Nigerians may spend almost N1tn extra every year on petrol once the Federal Government implements its newly approved 15% import tariff on Premium Motor Spirit (PMS), according to a price analysis by The PUNCH.
Data from the Nigerian Midstream and Downstream Petroleum Regulatory Authority shows that between January and September 2025, the country imported an average of 26.75 million litres of petrol daily. With the proposed tariff of N99.72 per litre, daily tariff payments could reach N2.67bn, amounting to N973.64bn yearly—a cost expected to be passed on to consumers through increased pump prices.
The tariff—approved by President Bola Ahmed Tinubu and conveyed via a letter signed by his Private Secretary, Damilotun Aderemi—was recommended by Federal Inland Revenue Service Chairman Zacch Adedeji. It seeks to impose a 15% duty on the CIF value of imported petrol and diesel to align import costs with domestic market realities and support local refining.
Adedeji explained that the measure is part of wider fiscal and energy reforms aimed at stabilising the naira, boosting domestic refining, and ensuring long-term energy security. He noted that while the initiative is not designed primarily to raise revenue, it is expected to discourage duty-free imports that undermine emerging local refineries.
Growing Concern Across the Oil Sector
Despite government assurances, the approval has triggered significant backlash from oil sector stakeholders who warn that the tariff could raise fuel prices, worsen inflation, and increase operational costs for businesses.
IPMAN’s National Publicity Secretary, Chinedu Ukadike, said the policy contradicts the principles of a deregulated market. According to him, favouring local producers through tariffs risks distorting competition and discouraging importers.
He argued that the government should instead incentivise local refineries by supplying crude and easing taxes, rather than imposing additional costs on fuel imports. Ukadike further cautioned that any upward adjustment in petrol pricing would fuel inflation—especially as the festive season approaches.
PetroleumPrice.ng CEO, Jeremiah Olatide, described the tariff as a “double-edged sword”—one that could raise government revenue but deepen economic hardship. He agreed that Nigerians may indeed pay close to N1tn more annually for fuel, warning that multiple levies, including a planned 5% surcharge, may intensify inflationary pressure.
Olatide added that the tariff might not eliminate fuel imports, as traders could still pursue importation and transfer the added cost to consumers.
Calls for Government Strategy and Market Stability
Olatide and other industry experts stressed that the government should prioritise stabilising crude production, expanding local refining capacity, and encouraging a naira-for-crude policy to lower production costs and improve price stability.
PETROAN President, Billy Gillis-Harry, expressed support for measures protecting local refineries but warned that poor execution could result in scarcity and job losses. He urged the government to fast-track refinery revitalisation to avert potential shortages during the Yuletide season.

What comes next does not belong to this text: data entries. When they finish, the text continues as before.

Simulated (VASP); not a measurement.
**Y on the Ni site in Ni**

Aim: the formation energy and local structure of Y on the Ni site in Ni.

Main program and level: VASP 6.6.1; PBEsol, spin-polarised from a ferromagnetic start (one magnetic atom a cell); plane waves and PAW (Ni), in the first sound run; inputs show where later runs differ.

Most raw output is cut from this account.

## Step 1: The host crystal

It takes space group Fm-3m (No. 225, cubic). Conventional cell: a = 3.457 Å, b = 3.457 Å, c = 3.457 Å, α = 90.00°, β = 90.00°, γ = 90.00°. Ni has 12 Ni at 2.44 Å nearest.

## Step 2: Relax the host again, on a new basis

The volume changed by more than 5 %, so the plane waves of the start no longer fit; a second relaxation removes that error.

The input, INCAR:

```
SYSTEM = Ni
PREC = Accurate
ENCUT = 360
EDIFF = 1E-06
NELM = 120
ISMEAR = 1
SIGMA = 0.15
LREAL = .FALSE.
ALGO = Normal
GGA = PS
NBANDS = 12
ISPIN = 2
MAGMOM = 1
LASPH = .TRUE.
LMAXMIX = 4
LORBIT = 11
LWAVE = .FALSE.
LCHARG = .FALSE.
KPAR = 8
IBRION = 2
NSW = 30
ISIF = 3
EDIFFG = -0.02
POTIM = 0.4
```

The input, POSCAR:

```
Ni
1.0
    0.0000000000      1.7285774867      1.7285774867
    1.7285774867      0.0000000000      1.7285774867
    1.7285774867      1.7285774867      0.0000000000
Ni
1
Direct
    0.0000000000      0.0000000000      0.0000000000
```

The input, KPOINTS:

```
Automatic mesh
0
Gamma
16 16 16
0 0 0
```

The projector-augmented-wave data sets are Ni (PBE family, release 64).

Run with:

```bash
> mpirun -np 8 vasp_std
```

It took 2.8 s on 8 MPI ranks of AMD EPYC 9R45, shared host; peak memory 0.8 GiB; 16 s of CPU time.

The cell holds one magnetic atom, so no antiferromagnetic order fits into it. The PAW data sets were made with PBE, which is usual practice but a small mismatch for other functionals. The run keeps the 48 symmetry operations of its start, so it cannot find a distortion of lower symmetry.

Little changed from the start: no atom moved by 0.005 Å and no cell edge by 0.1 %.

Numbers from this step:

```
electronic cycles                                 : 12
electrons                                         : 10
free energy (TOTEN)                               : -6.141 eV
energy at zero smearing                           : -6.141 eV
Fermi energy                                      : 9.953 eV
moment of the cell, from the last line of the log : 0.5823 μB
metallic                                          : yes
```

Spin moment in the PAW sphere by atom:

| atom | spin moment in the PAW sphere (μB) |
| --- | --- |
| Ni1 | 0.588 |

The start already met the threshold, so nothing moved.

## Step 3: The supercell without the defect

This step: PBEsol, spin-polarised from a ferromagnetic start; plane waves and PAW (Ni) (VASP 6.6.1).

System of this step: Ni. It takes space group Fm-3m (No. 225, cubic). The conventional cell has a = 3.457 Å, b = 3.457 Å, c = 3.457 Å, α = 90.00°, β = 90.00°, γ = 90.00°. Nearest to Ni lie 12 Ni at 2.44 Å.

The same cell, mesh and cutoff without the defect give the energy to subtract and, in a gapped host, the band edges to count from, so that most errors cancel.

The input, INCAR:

CPPE Supports the 15% Tariff
The Centre for the Promotion of Private Enterprise (CPPE), however, backed the new policy, calling it a strategic protectionist measure designed to rebuild Nigeria’s industrial capacity. Director Muda Yusuf said decades of overdependence on imports have weakened local industries and exposed the economy to global shocks.
CPPE noted that similar protectionist policies helped industries such as cement and flour grow significantly. It emphasised that the new tariff is not about isolationism but about enabling domestic refineries—including Dangote Refinery, NNPCL facilities, and modular plants—to compete fairly with cheaper imports.
The organisation added that protection alone is insufficient, urging the government to complement the tariff with tax incentives, low-interest financing, reliable energy supply, and infrastructure upgrades to ensure long-term industrial sustainability.